The classic solution to this would use sibling recursion:
<xsl:template match="transaction"> <xsl:param name="balance" as="xs:decimal"/> <transaction value="{@value}" balance="{$balance + @value}"/> <xsl:apply-templates select="following-sibling::transaction[1]"> <xsl:with-param name="balance" select="$balance + @value"/> </xsl:apply-templates> </xsl:template>
There are a number of difficulties with this approach. Firstly, everyone who has taught XSLT appears to agree that students have considerable difficulty producing the code above as the solution to this exercise, despite its brevity and apparent simplicity. Secondly, it relies rather heavily on the XSLT processor implementing tail call optimization; if you run this on a variety of popular XSLT processors, many of them will run out of stack space after processing 500 or so transactions, showing that they do not implement this optimization. Finally, the analysis needed to demonstrate that a streaming implementation of this code is feasible is far from easy, and one suspects that minor departures from this particular way of writing the code will invalidate any such analysis.

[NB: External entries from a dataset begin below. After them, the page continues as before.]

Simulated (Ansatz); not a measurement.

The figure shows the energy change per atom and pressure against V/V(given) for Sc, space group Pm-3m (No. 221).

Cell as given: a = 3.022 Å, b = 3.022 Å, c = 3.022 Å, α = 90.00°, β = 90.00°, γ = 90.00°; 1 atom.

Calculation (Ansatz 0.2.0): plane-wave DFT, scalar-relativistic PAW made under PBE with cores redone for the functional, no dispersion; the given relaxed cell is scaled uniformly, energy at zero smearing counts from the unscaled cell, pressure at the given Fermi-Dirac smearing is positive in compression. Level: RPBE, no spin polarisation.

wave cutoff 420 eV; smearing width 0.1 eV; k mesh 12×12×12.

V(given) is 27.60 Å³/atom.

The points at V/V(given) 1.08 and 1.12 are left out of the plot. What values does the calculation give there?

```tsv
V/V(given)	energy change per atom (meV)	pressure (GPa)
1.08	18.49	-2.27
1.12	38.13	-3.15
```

For all these reasons, XSLT 2.1 introduces a new instruction xsl:iterate
, which allows the solution to
be expressed as follows:
<xsl:iterate select="transaction"> <xsl:param name="balance" as="xs:decimal" select="0"/> <transaction value="{@value}" balance="{$balance + @value}"/> <xsl:next-iteration> <xsl:with-param name="balance" select="$balance + @value"/> </xsl:next-iteration> </xsl:iteration>
This has the appearance of a simple loop rather than functional recursion; it behaves
like
the familiar xsl:for-each
instruction with the added ability to set a parameter
after the processing of one value which is then available for use when processing
the next.
A key difference compared with the recursive solution is that the set of transactions
to be
processed is identified in one place, the select
attribute of the
xsl:iterate
instruction, rather than being the product of a sequence of
independent calls on following-sibling
. A useful consequence of this difference
is that termination is guaranteed.
Another way of looking at xsl:iterate
is as syntactic sugar for the
foldl
higher-order function found in many functional programming languages:
this applies a user-supplied function (the body of xsl:iterate
) to each item of
an input sequence (the value of the select
expression), with each iteration
delivering an accumulated value of some kind, which is made available as a parameter
to the
user-supplied function when called to process the next item.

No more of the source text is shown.